New York Stock Exchange
|New York Stock Exchange (NYSE)|
|Headquarters||New York, NY|
|Key People||Duncan Niederauer, Chief Executive Officer|
The New York Stock Exchange's origins go back to 1792, when 24 New York City stockbrokers and merchants signed the Buttonwood Agreement, in which they agreed to trade securities on a commission basis.  They began by trading five securities: three government bonds and two banks stocks.
These early New York brokers eventually established a formal organization, called the New York Stock & Exchange Board ("NYS&EB") in 1817. They rented rooms at 40 Wall street and adopted a constitution with rules for business conduct. The organization became the New York Stock Exchange in 1863.
The NYS&EB moved to temporary headquarters in 1835 after a fire destroyed more than 700 buildings in lower Manhattan.
In 1857, panic hit the markets after the collapse of the Ohio Life Insurance & Trust Company. Stock prices dropped 8 to 10% during a single trading session. As a result of the "Panic of 1857", stock prices slumped 45% since the first of the year.
Following the outbreak of the Civil War in 1861, the NYS&EB suspended trading in securities of the seceding Southern states.
In 1865 the New York Stock Exchange moved to 10-12 Broad Street, just south of Wall Street. It was also in 1865 that the exchange closed for a week following the assassination of U.S. President Abraham Lincoln.

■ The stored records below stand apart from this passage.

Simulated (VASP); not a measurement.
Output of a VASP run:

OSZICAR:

In 1868, membership at the NYSE became a property right and members could sell their seats.
A day called Black Friday in 1869 caused the market to fall as a result of speculation in the gold market.
In 1873, the NYSE closed for 10 days as a result of severe financial panic following the bankruptcy of Jay Cooke & Company, a prominent Philadelphia banking firm.
In 1907, the Panic of 1907 was triggered by rumors of financial problems at Knickerbocker Trust, a leading New York bank. This triggered a run on banks throughout New York City. This was America's most severe financial crisis to date and it was J.P. Morgan, Sr. who orchestrated a plan to infuse banks with cash and shore up the stock market.
As a result of an outbreak of World War I, the NYSE closes for 4 1/2 months following other securities exchanges around the world. The NYSE shut its doors on July 31, 1914 and was closed for the longest period in exchange history.
In 1929, stock prices fall sharply on October 24 with record volumes. Five days later the market crashes with a new record of 16 million shares traded. October 19, 1929 would be called "Black Tuesday" and would lead to the Great Depression.
In 1939, NYSE hires its firm full-time salaried president, William McChesney Martin, Jr.
The war year of 1943 saw the NYSE have women work on the trading floor for the first time, ending the tradition of men only.
On November 22, 1963 the exchange closes early to prevent panic selling after the assassination of U.S. President John F. Kennedy.
In 1971, the NYSE incorporated itself as a not-for-profit company.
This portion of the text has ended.